What is the meaning of the "$i$" featuring in the commutation relations of the Galilean/Poincare group? I apologize in advance for such a silly question. I am trying to understand the Lie algebra of the Galilean group. Looking at the commutators e.g. on wikipedia, some of the commutation relations give imaginary answers e.g. $[L_{ij},P_k]=i[\delta_{ik}P_j-\delta_{jk}P_i]$. But this should be a real Lie algebra?  Where can I find the vector $iP_j$? How should I interpret this? An exceedingly basic answer for this exceedingly basic question would be much appreciated.
 A: As far as I can tell, this is a physics convention. A simpler example is the use of the Pauli matrices to describe $\mathfrak{su}(2)$, which satisfy the commutation relations
$$[\sigma_1, \sigma_2] = 2i \sigma_3$$
$$[\sigma_2, \sigma_3] = 2i \sigma_1$$
$$[\sigma_3, \sigma_1] = 2i \sigma_2.$$
The Pauli matrices have the property that the matrices $i \sigma_1, i \sigma_2, i \sigma_3$ form a basis of the usual copy of $\mathfrak{su}(2)$ inside $\mathfrak{gl}_2(\mathbb{C})$. Physicists work with the Pauli matrices rather than $i$ times the Pauli matrices because they are Hermitian and so define observables in quantum mechanics. 

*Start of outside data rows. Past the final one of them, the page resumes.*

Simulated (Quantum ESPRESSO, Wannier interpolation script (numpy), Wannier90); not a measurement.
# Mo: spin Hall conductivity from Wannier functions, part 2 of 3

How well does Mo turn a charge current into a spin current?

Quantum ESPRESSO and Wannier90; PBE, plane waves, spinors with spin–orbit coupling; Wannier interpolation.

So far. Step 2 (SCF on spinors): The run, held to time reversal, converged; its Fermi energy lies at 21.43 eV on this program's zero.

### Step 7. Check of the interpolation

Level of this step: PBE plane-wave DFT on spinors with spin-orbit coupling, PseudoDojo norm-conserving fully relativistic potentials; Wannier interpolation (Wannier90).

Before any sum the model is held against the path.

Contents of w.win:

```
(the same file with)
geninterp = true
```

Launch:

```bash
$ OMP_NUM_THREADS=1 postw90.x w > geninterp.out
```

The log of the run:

More abstractly, if $\mathfrak{g}$ is a real Lie subalgebra of $\mathfrak{u}(n)$ for some $n$, then you can consider $i \mathfrak{g}$, the subspace of $\mathfrak{gl}_n(\mathbb{C})$ consisting of $i$ times the elements of $\mathfrak{g}$; since $\mathfrak{g}$ consists of skew-Hermitian matrices, $i \mathfrak{g}$ consists of Hermitian matrices, and you can rewrite the commutation relations of $\mathfrak{g}$ using $i \mathfrak{g}$ instead if you want, which introduces a factor of $i$ everywhere.